RE:  "Introducing MicroXML
>>> <extref docno="CTA 50-970" linktype="message" href="CTA 
>>> 50-970 is not included in this document set." color="green" 
>>> popup="1" />
>>> 
>>> Note the linktype and the content of the href which of 
>>> course, isn't an html href but hey, who cares?  :)

>>I don't know where the example comes from, but it goes to my
>>point exactly.  The semantics of that markup is too important
>>to be left out for re-invention by everyone.  It needs to be
>>nailed down with 10-ton bolts!!!!

It comes from a military standard for US Army technical manuals.  The
earlier example using processing instructions comes from a US Army
application, IADS.  And it is still working but mostly because a) it
does its job and b) the US Army owns it, develops it and uses it.  

IADS predates web browsers but already used style sheets, hyperlinking,
etc.  It has what you are describing:  a fixed vocabulary.   In fact,
#FIXED attributes from SGML were an early way to annotate this sort of
thing.  It was in fact, a DTD-less SGML browser.   

IOW, there are markup hypermedia browsers (at least one still standing)
that do exactly what you are describing.  They interleave a fixed
application language into ANY markup including ones that already have
their own semantics for links.   You may want to note that what xml:base
does was done with entity declarations once upon a time before it became
necessary to reinvent them.   People such as me have jobs because like
COBOL programmers, we know how those work (meaning I can read a DTD,
edit in Notepad++ and program so I replace four slots/persons.  Cheap!).

>>That's exactly the problem.  Build it into the language, problem 
>>disappears! Well ok, there may be other problems. 

Well, build it into a separate language and interleave it into the rest
but we're quibbling syntax and legal/contract definitions on that one.
Would you believe me if I told you all of this was discussed endlessly a
decade and a half ago?  HTML had the upper hand in that even though it
had a crummy browser, it was free and it worked for the trivial tasks.
Then with mountains of money and publicity, it became the kudzu of the
information age.  Now it takes its final evolutionary form as HTML5:  it
owns the parse.

And it will die rather more quickly than anyone suspects, but that is a
prediction yet to be realized.
 
>>XML may live on for 1000 or more years, if we make it.
>>How many times can that markup be reinvented?  And each time it
>>gets reinvented is one more reason to not use XML.

It won't exactly get reinvented. Mauled and rebranded is more likely.  I
believe, and John can correct me, MicroXML is a JSON competitor because
it turns out XML is not the best solution to the problem it was touted
to solve: bits on the wire.  On the other hand, let's say Microsoft
makes noise with its Javascript patent, then JSON doesn't look too
healthy and that is precisely why markup if not XML was invented and why
keeping it free of application layers is A Good Thing.

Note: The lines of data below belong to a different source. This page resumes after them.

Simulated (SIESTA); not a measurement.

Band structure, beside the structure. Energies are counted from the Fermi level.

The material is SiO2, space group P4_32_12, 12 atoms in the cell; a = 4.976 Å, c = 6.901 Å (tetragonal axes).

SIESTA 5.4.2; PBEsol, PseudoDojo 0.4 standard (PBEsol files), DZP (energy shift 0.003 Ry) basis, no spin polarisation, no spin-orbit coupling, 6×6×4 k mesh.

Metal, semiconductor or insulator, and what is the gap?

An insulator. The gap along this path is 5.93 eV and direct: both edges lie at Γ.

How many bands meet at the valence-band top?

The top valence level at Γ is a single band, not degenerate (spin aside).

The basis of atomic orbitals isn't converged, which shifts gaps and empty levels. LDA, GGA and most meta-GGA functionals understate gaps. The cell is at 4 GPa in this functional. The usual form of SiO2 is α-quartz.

Notice that the markup examples I gave above come from standards that
predate the web by almost a decade.  The DTD used for that is huge and
bulky.  Not important except to note that Internet Time and
Inevitability proved to be yet another myth.   All technologies that get
widespread uptake develop like a wildfire until the uptake reaches some
point of distribution and then switching costs take over.   That is your
main challenge in this proposal.  Where the investments are fairly
large, so are the switching costs.  

That is one reason I have a job.  :)  They can't afford to move on.

>>I'm on board with XSL! Why do you say was/?

Some noises that the XSL-FO part of it may be deprecated as solutions
converge around CSS on the web.   That will be a problem for the world I
work in that makes heavy use of XSL-FO with PDF.  On the other hand, it
is a tooling problem and we simply buy new tools, we don't sell them.

>>Wow.  Still, can you imagine what the impact of this would be on
putting
>>hypermedia affordances in the XML namespace?

I certainly can.   Lawyers get a lot richer.